Current and Voltage Meters

Discussion in 'Homework Help' started by theluckyone, Sep 13, 2004.

  1. theluckyone

    Thread Starter New Member

    Sep 13, 2004
    1
    0
    I am looking at the basic design and calculations for current and Voltage meters. The questions give a meter resistance and tells you the full scale deflection current. then it asks you to calculate the resistance needed in parallel to change the full scale deflection current; finally asking for the combined resistance of the meter. I would like to know what Full scale deflection means and what equations I would need based on the information given to be able to calculate the new deflection current. No voltage measurement is given for the current meter and no current is given for the voltage meter.

    I attached the questions (numbers 4 and 5)
     
  2. beenthere

    Retired Moderator

    Apr 20, 2004
    15,815
    282
    Hi,

    Back in the old days of Simpson 260's, meters were analog in nature. The meter movement, so called, was actually a weenie DC motor. It was forced back to zero by a hairspring, which exerted a constant force against the motor shaft. There was a needle attached to the shaft that acted as the indicator.

    Full scale deflection occured when the current through the meter movement rotated the needle clockwise to a stop. Most meters had 60 deg. swing, some 90.

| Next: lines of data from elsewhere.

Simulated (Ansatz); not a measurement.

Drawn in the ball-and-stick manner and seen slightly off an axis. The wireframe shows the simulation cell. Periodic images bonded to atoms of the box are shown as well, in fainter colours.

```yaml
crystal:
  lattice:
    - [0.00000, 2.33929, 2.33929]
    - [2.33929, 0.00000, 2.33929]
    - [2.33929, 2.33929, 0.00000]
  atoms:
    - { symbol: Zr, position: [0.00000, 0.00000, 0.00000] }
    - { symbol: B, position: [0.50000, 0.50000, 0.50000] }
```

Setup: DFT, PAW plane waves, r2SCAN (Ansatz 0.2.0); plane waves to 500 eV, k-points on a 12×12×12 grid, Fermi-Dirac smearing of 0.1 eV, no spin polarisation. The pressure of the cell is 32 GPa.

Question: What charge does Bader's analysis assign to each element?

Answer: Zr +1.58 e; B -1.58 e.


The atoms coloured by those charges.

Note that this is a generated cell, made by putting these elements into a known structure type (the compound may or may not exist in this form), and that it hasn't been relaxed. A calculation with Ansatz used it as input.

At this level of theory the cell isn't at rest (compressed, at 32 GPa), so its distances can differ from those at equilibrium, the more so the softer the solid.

    To act as a voltmeter, large-value resistors were switched in series with the movement, such that the resulting current drove the indicator through an angle that corresponded to the applied voltage. A rotary switch selected a path through an elaborate resistor network to scale the current.

    Consider your resistors as voltage-to-current converters in these problems. For number 4, Rx has to shunt current around the 100 ohms of the movement so there's only enough across the meter branch to push 25 microamps fo rthe full scale deflection of the meter. In 5, Rx has to be large enough that only 50 microamps flows through the series circuit. variations on E = IR will get you there.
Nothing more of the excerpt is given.